By Daphne Abeel
Special to the Mirror-Spectator
Dead Man’s Shadow by Leonardo P. Alishan.
Mazda Publishers. 2011. 144 pp.
ISBN: 978-1-56859-287-9.
The poet’s father named him Leonardo after the great artist, Leonardo da Vinci, but most of his friends called him “Nardo.” And he had a group of devoted friends and admirers, two of whom, Lucian Stone and M.R. Ghanoonparvar, have written an appreciative introduction and afterword, respectively, to this posthumously published volume of Leonardo P. Alishan’s poetry.
His was a dark world, heavily shadowed by the Armenian Genocide, which his grandmother Guyane Abrahmian survived, but only after experiencing unspeakable horrors, including the beheading of her own father, the abandonment of her mother and a possible rape. And his life was marked by other tragedies as well — the death of his brother and the ultimate failure of his marriage. His themes are death, exile, loss, war and identity, only occasionally leavened by lyrical descriptions of the remembered lush gardens of Isfahan.
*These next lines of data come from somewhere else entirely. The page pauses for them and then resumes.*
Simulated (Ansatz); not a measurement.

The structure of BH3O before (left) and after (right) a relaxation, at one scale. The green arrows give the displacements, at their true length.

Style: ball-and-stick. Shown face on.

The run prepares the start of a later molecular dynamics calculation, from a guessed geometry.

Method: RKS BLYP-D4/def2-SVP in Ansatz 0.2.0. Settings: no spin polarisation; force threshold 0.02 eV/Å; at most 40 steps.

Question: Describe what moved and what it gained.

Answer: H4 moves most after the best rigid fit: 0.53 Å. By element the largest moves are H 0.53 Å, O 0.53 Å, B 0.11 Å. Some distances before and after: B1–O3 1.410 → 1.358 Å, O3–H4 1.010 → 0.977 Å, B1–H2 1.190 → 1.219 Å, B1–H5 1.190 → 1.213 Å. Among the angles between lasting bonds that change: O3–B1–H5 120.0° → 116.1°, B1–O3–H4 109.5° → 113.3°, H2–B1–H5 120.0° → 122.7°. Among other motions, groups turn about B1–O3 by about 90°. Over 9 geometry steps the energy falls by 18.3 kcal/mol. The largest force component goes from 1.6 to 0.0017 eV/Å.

Alishan was born in 1951 in Tehran to Armenian parents, both of whom were natives of Isfahan. He earned a bachelor’s degree in 1973 from the National University of Iran and was then accepted for graduate study at the University of Texas in Austin. Sacco, his younger brother, also immigrated to Texas, but the two siblings followed very different paths. Sacco, who was addicted to drugs, died of an overdose in 1997. Nardo would move to Salt Lake City with his wife, where he was hired as a teaching fellow by the Middle East Center at the University of Utah. There he taught Persian and comparative literature.
Alishan’s first language was Armenian, his second Farsi and English was his third. Yet, he wrote his poems in English, often using the Japanese models — haiku, tanka and senryu. These Japanese models all mandate short poems of just a few lines and Alishan wrote many of these. But there are also longer works, written in free verse.